And that’s understandable. Official church doctrine can’t just change overnight, so a shadow, unwritten, “living doctrine” has emerged that adapts to modern needs. Think of Constitutional law in the US. We have an 18th Century document governing a 21st century nation. The document itself says nothing about freedom of movement, non-discrimination based on gender, the right to marry, the right to education, and so on. Yet all of those crucial freedoms have grown up into a shadow, unwritten, “living Constitution.” In many ways it’s unfortunate that some of our foundational ideals aren’t written down in our most basic law. But it makes sense given how politically difficult it is to amend the Constitution.
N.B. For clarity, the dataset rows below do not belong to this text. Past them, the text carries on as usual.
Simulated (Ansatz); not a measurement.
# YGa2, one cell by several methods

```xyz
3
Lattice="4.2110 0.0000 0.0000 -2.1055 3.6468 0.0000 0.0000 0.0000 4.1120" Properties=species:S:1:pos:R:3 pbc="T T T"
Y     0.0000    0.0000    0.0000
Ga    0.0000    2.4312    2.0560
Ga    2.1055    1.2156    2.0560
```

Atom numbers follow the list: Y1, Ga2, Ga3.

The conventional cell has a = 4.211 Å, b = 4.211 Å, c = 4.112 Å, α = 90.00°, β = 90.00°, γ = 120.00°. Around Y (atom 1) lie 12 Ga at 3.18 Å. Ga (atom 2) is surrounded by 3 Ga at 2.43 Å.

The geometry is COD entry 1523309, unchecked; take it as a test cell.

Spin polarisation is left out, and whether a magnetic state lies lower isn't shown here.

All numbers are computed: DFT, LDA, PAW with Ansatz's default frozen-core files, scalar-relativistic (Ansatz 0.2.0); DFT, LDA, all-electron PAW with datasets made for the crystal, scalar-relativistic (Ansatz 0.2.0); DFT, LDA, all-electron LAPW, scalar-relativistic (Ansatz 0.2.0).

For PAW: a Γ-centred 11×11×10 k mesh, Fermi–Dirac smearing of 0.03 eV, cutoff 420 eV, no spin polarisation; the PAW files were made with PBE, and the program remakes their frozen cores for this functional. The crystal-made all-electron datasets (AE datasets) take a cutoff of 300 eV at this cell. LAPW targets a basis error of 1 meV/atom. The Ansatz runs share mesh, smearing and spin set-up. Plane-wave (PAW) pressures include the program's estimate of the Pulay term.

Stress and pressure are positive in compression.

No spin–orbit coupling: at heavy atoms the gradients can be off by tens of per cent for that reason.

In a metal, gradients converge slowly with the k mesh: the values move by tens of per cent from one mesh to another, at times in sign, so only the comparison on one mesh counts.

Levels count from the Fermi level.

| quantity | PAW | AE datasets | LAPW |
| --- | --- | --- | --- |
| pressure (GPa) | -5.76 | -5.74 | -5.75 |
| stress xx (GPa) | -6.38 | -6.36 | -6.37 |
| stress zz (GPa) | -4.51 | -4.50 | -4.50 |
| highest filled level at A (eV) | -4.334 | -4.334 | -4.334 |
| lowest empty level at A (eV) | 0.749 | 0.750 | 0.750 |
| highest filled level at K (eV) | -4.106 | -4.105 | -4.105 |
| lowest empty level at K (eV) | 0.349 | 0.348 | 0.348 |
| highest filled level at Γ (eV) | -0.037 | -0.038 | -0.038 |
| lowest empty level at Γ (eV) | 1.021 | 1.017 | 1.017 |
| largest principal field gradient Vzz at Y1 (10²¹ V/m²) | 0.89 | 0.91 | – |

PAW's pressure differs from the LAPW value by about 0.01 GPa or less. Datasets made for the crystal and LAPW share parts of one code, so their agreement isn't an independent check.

In the end, the the ambiguous status of contraception and sex within the Church — the official doctrine disapproves, while a growing shadow consensus says, “eh, whatever” — isn’t terribly surprising. In fact, it ought to be expected by someone who understands the politics of large organizations. But one unfortunate outcome is that church officials who try to reconcile their official doctrine with informal accommodations just end up sounding completely stupid.

Case in point: this guy. Here’s the BBC’s interview with Archbishop Vincent Nichols:

Any form of birth control that might interfere with conception, such as condoms or the Pill, is regarded as sinful by the Catholic Church. The Church also argues that, in any case, all children should be welcomed as a gift from God. … [Quoting Archbishop Vincent Nichols], “I think when it comes to Third World poverty and the great pressure under which many women are put by men, I can see the arguments, why, in the short term, [the] means that give women protection are attractive.” … “If we solve the poverty, then consistently we know that the birth rate comes down. If we provide people with security, then consistently birth rates will come down. And they’re the radical issues that we should be addressing, not short-term intrusive fixes.”

Sorry, Archbishop, but you clearly don’t understand sex. “Solving poverty” doesn’t bring down birth rates on its own. If you give a Bangladeshi woman living in poverty with 5 kids already to her name a sudden infusion of cash that can bring her living standard up to US average, she will not magically become less fertile. The real reason that birthrates fall as incomes rise is that richer people have more knowledge of, access to, and ability to afford contraception. Period. [Pun intended].

It’s almost as if this priest’s basic reasoning functions have been attenuated by the drive to rationalize the Church’s awkward, contradictory stances on sex.

We shouldn’t necessarily expect a unitary Church doctrine that makes sense within itself and in relation to the real world. We ought to expect a messy, contradictory mish-mash that is the result of centuries of political and ideological compromises and a rapidly changing secular world. But we can at least expect some basic common sense reasoning from the Church. I realize all churches are political, but it’s just embarrassing when your religious leader sounds like a politician trying his best to avoid answering the question.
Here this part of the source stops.